IN THE COURT OF APPEAL OF THE COOK ISLANDS
HELD AT RAROTONGA


CA No: 7/10


BETWEEN:


THE ATTORNEY GENERAL on behalf of the Government of the Cook Islands
Appellant


AND:


APEX AGENCIES LIMITED a duly incorporated company with its
registered office at Rarotonga
Respondent


Coram: Barker, P
Fisher, JA
Paterson, JA


Hearing: 12 July 2010 (at Auckland)
Decision: 19 July 2010


Counsel: Solicitor-General, Mr T Elikana and Dr A Frame for Appellant
P J Dale and A Manarangi for Respondent


JUDGMENT OF THE COURT


Solicitors: Crown Law Office, Rarotonga for Appellant
A Manarangi, Rarotonga for Respondent


INTRODUCTION


[1] This is an appeal from a judgment of Weston J (as the Chief Justice then was) delivered on 19 May 2010, after a two-day hearing in the previous month.
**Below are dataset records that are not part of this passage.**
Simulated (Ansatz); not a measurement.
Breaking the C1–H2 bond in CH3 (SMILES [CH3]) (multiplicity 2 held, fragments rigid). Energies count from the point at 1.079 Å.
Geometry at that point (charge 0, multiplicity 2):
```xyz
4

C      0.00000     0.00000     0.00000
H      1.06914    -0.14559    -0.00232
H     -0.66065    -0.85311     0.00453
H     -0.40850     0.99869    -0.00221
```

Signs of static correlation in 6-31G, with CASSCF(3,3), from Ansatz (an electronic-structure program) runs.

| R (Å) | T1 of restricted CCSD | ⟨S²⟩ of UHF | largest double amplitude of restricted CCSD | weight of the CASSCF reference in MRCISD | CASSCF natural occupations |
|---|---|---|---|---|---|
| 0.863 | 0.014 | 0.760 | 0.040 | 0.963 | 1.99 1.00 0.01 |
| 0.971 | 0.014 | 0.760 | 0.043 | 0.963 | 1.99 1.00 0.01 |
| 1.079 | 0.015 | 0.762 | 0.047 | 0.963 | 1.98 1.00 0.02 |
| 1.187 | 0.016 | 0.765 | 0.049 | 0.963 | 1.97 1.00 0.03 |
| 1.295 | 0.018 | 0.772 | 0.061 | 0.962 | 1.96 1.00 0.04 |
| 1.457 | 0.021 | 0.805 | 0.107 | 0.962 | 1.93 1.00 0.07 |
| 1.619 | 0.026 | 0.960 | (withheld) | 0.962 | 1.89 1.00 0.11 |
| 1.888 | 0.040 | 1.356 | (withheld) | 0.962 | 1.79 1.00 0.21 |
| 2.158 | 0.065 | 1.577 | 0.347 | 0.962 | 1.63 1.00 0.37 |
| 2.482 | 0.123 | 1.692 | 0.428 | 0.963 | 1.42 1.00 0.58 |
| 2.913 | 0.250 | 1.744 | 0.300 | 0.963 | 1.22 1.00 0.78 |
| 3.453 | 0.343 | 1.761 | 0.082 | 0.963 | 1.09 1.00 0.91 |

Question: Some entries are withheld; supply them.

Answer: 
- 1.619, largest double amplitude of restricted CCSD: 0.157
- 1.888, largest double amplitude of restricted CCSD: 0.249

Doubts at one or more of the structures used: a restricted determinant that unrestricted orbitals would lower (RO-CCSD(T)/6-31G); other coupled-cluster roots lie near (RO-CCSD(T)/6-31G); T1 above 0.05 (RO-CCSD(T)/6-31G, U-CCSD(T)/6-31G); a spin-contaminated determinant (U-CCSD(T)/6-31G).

[2] The litigation arises out of a settlement agreement between the Crown in right of the Cook Islands (represented by the Attorney General) as Appellant and Apex Agencies Limited, the Respondent. This agreement was the result of a mediation conducted in Rarotonga on 11 December 2009 whereby the Government of the Cook Islands, represented by the then Minister of Finance, Sir Terepai Maoate and advised by Mr C H Toogood QC of the New Zealand Bar, agreed to settle litigation between the parties on the terms contained in a detailed settlement agreement signed on behalf of both parties.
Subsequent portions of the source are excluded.